No more Clear Channel bids?

Thomas H. Lee Partner's Scott Sperling says private equity firms can't afford to raise bid again; shareholders to vote May 8.

By Grace Wong, CNNMoney.com staff writer

NEW YORK (CNNMoney.com) -- Shareholders may have muscled the private equity suitors pursuing Clear Channel into raising their offer for the radio station giant once, but don't expect it to happen again.

Scott Sperling, co-president of Thomas H. Lee Partners, says the buyout firms were reluctant to raise their bid the first time around, and insists they simply can't afford to increase it again.

"[Our financing sources] don't have anything left. We don't have anything left," he said at a private capital conference in New York on Tuesday.

Clear Channel (Charts, Fortune 500) agreed to be bought by private equity firms Thomas H. Lee Partners and Bain Capital in November of last year, but dissenting shareholders threaten to derail the deal.

In an effort to win over shareholders, the buyout firms raised their cash offer last week from $37.60 a share to $39 a share, or about $19.4 billion.

The Clear Channel deal highlights the growing tension between public shareholders and private equity firms. Shareholders have been highly critical of the deal, arguing it undervalues the company.

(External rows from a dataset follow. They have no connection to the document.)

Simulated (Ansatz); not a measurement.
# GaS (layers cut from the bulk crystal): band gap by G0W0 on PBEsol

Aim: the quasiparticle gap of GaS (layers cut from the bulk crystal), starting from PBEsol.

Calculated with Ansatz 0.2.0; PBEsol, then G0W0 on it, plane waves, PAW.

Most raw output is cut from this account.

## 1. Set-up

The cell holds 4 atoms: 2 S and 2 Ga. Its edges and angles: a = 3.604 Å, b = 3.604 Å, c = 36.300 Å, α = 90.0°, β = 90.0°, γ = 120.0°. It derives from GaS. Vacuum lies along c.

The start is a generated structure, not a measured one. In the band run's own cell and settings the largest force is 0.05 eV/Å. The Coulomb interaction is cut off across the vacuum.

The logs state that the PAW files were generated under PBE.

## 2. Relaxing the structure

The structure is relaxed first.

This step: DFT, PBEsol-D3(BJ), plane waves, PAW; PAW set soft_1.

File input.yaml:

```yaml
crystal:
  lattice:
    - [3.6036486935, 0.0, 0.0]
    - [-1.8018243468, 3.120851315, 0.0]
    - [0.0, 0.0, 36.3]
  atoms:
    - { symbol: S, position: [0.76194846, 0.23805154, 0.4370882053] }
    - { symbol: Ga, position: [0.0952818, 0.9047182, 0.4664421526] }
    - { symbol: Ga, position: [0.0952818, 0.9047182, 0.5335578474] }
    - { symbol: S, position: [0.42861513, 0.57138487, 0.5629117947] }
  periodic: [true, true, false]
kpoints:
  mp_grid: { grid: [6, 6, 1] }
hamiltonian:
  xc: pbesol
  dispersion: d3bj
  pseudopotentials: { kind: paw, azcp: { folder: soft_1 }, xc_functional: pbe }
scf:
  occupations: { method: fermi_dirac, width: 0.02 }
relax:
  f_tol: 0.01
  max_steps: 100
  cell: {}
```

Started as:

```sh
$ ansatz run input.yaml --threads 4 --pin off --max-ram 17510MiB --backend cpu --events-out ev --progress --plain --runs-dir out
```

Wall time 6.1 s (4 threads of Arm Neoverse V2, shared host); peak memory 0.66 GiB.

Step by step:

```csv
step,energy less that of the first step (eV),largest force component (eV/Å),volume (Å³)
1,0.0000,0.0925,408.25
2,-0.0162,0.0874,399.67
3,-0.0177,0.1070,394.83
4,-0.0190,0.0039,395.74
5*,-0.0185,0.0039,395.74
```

Sperling said he thought private equity firms were offering a fair price for Clear Channel, adding that the bidding was opened up to competitive auction.

He also noted the significant premium offered to shareholders. The bid on the table represents a premium of 33 percent over the average price the stock traded at in the 60 days before the company said it was exploring strategic options.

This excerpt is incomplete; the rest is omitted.